Frame rust, POR15, bellypan repair
I have been putting off repair to the belly pan area right in front of the sheet containing the power cord/sewer hose compartment. Since the smaller sheet was also bent, I drilled out all the rivets, removed and straightened it out. As I was removing the sheet, I noticed that the frame was very pitted and there was much rust scale. It doesn't look like the frame has rusted through anywhere but there was rust scale on the inside of the frame as well as on the outside of the compartment. I chipped away most of the scale after drilling out the other belly pan rivets. The frame crossmember going through the stabilizer jacks seems fine. Some fiberglass insulation was missing and part was compressed by the bent aluminum. I straightened this sheet out as well and will repair a 2" X 4" hole in the very center of the sheet.
I will probably get POR15 but wanted to know if any of the colors were any better than the others, i.e. black vs. silver? Most of the frame will not see daylight but the rear area where the hatch opens up will from time to time. Do I need to topcoat this or not? Also, should I put a bead of Trempro 635 or Sikaflex around the inside where the frame meets the bellypan in this rear compartment or just let her drain?
Let drain, the color is up to you, if there is daylight once in while no top coat is needed.
You can't do much with the rust inside the frame, I took a few different size pieces of tubing on teh end of a vacum and cleaned it out.
POR has very strong oders even outside get a respirator the one withtwo filters not a little mask.
POR does not stink going on initially - it stinks as it sets up hours later which is just about the time it needs a second and later a third coat. The false sense it is a normal paint will lead to a two day fume hangover so use a solvent safe respirator.
POR will get a powdery flat sheen from weathering - I think it looks nice as is and their web site says its just cosmetic.

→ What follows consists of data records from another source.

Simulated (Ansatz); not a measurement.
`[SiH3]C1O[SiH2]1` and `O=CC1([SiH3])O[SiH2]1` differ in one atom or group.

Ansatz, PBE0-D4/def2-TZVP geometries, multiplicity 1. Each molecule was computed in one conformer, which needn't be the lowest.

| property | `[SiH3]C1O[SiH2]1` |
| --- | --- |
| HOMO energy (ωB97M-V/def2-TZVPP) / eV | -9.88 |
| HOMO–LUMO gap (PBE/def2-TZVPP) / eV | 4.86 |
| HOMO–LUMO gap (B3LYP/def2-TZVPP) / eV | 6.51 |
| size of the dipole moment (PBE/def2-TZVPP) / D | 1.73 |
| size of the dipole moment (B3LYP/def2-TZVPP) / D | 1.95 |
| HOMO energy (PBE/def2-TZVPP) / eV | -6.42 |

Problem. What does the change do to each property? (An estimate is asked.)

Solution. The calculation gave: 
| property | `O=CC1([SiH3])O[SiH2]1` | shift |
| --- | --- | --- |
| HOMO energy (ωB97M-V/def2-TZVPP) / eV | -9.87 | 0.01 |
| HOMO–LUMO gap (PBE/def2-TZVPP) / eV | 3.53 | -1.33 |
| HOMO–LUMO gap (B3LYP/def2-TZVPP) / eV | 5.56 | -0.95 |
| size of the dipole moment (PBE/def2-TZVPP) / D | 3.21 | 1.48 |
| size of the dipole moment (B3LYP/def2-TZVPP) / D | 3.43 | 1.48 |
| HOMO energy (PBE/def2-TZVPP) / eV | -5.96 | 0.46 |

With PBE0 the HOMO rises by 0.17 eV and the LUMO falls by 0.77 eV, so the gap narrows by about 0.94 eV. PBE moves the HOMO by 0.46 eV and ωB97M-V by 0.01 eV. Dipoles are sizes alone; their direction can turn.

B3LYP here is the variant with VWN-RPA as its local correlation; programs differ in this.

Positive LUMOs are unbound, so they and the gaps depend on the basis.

Before you paint get the sources of the moisture stopped - seam sealing, loose rivet checks, window gaskets, pluming leaks etc. all need attention. Do not seal the belly pan up - but do seal the lower trim rail to keep it from scooping the water sheeting down the shell into the belly area. Also confirm the drain tubes actually perforate the belly aluminum to drop water onto the ground - any mineral salts in the water will etch the metals and the FW tank pink anti-freeze will wick all over the place and never really dry out.
If you are in the compartment with the primary ground wire that attaches to the frame it is a good idea to reterminate the connection and ensure there is no corrosion between the wire clamp and iron. When you have it cleaned up and metal-to-metal some automotive spark plug dielectric silicone paste added on assembly should keep it rust free for quite a few years.